Monday, April 18, 2011

K'naan and Violence

For those of you who were at the K'naan/ Lupe concert on Sunday, did you know that K'naan learned how to fire a gun at age 8, and accidentally blew up his school at age 11 with a hand grenade that he had mistook as an old, dirty potato? He is from Mogadishu, one of the roughest cities on Earth, and he saw his friends being killed by gunmen as he was running away. When he escaped from Somalia's civil war to the US, he began to learn music as a form of expression. Since then, he has nurtured the ambition to "reform" hip-hop. A very important aspect of his music is that it is never violent. K'naan is determined not to bring violence into his music. He raps, "If I rhyme about home and got descriptive/ I'd make 50 Cent look like Limp Bizkit". He says that his homeland is very different from American cities in that the violence isn't restrained to pockets: it is everywhere. There is no escape. He says Somalis don't turn to violence as an escape, because violence is their only reality. K'naan is very diplomatic. He doesn't condemn other rappers for dwelling on their own experiences with violence, but he's very focused about what he wants to create. He is determined to make people contemplate deep subjects whenever they listen to his lyrics. Maybe it is his inspirational story and peaceful stance that gives him his universal appeal, and made his hit song Wavin' Flag the official anthem of the 2010 World Cup. From my own experience in the audience on Sunday, he is an amazing, charismatic stage performer who sends a very clear, positive anti-violence message. That alone makes him unique in the hip-hop world.

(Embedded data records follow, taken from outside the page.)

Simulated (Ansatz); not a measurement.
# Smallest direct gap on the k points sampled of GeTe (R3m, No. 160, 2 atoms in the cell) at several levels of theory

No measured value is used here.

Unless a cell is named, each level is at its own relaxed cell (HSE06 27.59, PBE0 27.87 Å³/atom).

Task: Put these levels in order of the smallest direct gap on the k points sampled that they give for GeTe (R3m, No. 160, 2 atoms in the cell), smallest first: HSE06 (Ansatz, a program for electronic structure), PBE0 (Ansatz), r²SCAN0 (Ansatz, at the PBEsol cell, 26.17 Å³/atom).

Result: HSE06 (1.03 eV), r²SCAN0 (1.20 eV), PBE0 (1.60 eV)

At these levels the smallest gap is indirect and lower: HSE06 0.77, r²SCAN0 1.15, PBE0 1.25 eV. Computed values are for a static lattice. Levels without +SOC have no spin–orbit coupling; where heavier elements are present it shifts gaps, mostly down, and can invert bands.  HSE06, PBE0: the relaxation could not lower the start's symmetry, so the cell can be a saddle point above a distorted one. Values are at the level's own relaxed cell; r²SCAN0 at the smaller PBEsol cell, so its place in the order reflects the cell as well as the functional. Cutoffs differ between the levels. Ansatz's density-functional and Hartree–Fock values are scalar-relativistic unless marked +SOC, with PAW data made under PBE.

  1. While I would first like to point out that Wavin' Flag was written by Bruno Mars (who will be forever associated with writing "cute" lyrics), I find it refreshing that the genre has found a way to move away from the elegies on urban violence in inner city America. While those topics are clearly very compelling, I find the international prespective on rap/hip hop to be intriguing as it presents a completely different way of addressing the universality of violence. I'm curious whether it's a set of cultural values that drives american artists to brag about how many shots they put in their enemies as opposed to as a medium that promotes escape to fantasy rather than confrontation with reality

  2. Our discussions on violence have not tapped into the topics that K'naan describes or what Lupe Fiasco describes in his song "Little Weapon." In Lupe's song he describes one such scenario in which a young kid of ten or eleven years of age must kill five more people in order to get a soccer ball from his commander and how he is too young to hold up a rocket launcher yet. The fact that children of this age are raised learning how to shoot heavy artillery is an abomination and undoubtedly creates lasting effects in the development of our youth. Lil Wayne may be proud of the gat he carried in his draws but he never had his neighborhood burnt to the ground by renegade insurgents.